The Pilsen neighborhood has been at the center of battles over gentrification. Now the longtime Mexican American community is facing a new twist involving old buildings.
Architectural preservationists worry that many of the neighborhood’s historic buildings will be threatened by ongoing development in the area. In May, the Commission on Chicago Landmarks recommended that the city designate parts of Pilsen as a landmark district to protect more than 700 structures, many more than 100 years old. It would also safeguard murals in the district.
“It would be the largest landmark district in Chicago,” said Ward Miller, executive director of Preservation Chicago, which worked with the city on the proposal. Miller says that while the designation would require property owners to maintain the historic look of building facades and rooflines, it would not limit changes to the building interiors or parts of the exterior not visible from the street.
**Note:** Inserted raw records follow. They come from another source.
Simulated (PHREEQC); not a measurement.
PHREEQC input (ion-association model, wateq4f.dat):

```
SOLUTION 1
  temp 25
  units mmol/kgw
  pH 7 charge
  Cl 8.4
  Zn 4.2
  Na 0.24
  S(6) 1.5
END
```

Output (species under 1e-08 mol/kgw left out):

Still, many Pilsen property owners are concerned about the restrictions and the added cost.
Arturo Garza grew up in Pilsen and owns five properties in the proposed district. One, he says, is a single-story building with taller buildings on either side.
“When I bought it, my plan was to build a taller building there. This won’t let me,” he said. Garza says he and other property owners have gotten signed affidavits from more than 20% of the property owners in the district saying they oppose the plan. \
Ald. Byron Sigcho-Lopez, 25th Ward, says he understands the need to preserve historic buildings. “But after looking more carefully at this I was absolutely convinced that we needed more time to hear from Pilsen residents,” he said.
Proponents argue that in addition to preserving the significant art and architecture, creating a landmark district would help slow further displacement of the community’s longtime residents. Yet Sigcho-Lopez, a longtime anti-gentrification activist in Pilsen, says he is hearing much more opposition from residents than support.